A splitting headache: Rain splits cherries, but damage is variable

Hood River Cherries in the rain. Significant rainfall can cause cherries to swell and burst.

Photo by Adam Lapierre
Hood River Cherries in the rain. Significant rainfall can cause cherries to swell and burst.

The concerns packhouses and orchardists had regarding the weather forecast were realized late last week when early summer rains swept through the Gorge and split cherries that were ripening in many Hood River Valley orchards.

Chad Wimmers, vice president of raw product at Diamond Fruit Growers in Odell, reported Monday afternoon that Hood River County’s Bing cherries, which Diamond growers started harvesting mid last week, “took it pretty hard,” and were damaged due to the amount of precipitation that was received primarily on Thursday and Friday last week. Ripening cherries can swell to the point of bursting their skins if they receive too much water, making the fruit unmarketable to grocery stores or fruit stands.

However, Wimmers said later varieties that had yet to ripen, such as Lapins and Lamberts, made it through the rain comparatively unscathed, which has created wide-ranging damage percentages.

“We can see anything from 0 percent [damage] on some varieties on up to 65 and 70 percent and those you have to walk away from,” he explained. “There are some guys who are throwing in the towel.”

Dana Branson, administrator at the Oregon Sweet Cherry Commission, said her own cherry orchard, located on Reed Road in Hood River, sustained enough damage that she might decide to leave the rest of the crop on the trees. Most of the orchard’s 14 acres are planted with Rainiers, which she reported are softer and are more susceptible to cosmetic flaws.

Branson estimated she had not quite half her crop picked and either might leave the rest or try and salvage some on her own. After paying for labor and packing, Branson suspected the effort wouldn’t be worth the cost due to the damage to the cherries.

“By the time you do all that, your return’s not good enough,” she explained. “It’s not worth it.”

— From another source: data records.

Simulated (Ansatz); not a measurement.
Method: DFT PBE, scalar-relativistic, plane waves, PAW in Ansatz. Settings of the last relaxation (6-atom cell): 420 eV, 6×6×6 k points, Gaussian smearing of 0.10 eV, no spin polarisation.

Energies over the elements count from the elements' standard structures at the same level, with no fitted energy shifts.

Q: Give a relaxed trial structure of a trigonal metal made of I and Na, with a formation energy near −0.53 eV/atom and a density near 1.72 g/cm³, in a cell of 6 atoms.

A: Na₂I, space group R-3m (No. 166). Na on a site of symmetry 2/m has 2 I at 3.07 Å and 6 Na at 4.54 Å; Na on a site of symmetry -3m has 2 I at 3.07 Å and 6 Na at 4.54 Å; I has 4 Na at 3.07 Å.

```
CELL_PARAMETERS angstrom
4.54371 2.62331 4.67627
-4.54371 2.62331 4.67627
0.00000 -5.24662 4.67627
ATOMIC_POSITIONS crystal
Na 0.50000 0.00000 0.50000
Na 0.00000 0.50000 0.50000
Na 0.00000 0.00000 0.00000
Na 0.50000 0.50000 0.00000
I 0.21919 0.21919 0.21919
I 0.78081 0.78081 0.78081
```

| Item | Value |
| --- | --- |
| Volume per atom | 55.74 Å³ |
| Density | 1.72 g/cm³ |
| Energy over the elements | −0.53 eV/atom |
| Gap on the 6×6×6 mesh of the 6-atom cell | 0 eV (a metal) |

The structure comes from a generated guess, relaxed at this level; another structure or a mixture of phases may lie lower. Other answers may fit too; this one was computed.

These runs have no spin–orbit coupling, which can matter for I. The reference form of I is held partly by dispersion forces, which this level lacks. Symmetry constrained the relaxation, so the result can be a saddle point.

Wimmers said most of the damage to the cherries has been caused by splitting on their sides and stem bowls and he expected that, “we can see some sunburn and some softness,” due to temperatures that were forecast to rise to the mid-90s on Tuesday.

Despite the bad luck with the weather, Wimmers reported this cherry season was “a good year as far as flavor and quality,” and there were “still a lot of cherries up in the valley.” He estimated about 30 percent or more of the Bing crop was “in the barn.”

Last year, in the midst of the Bing harvest, orchards were hit with intermittent rain and then heat for several days, which severely split the cherry crop, with the majority of orchards seeing upwards of half their fruit split. Wimmers said this time around, the splitting wasn’t as great and less fruit would have to be culled.

“We’re certainly in better shape than last year,” he said. “We’re alright.”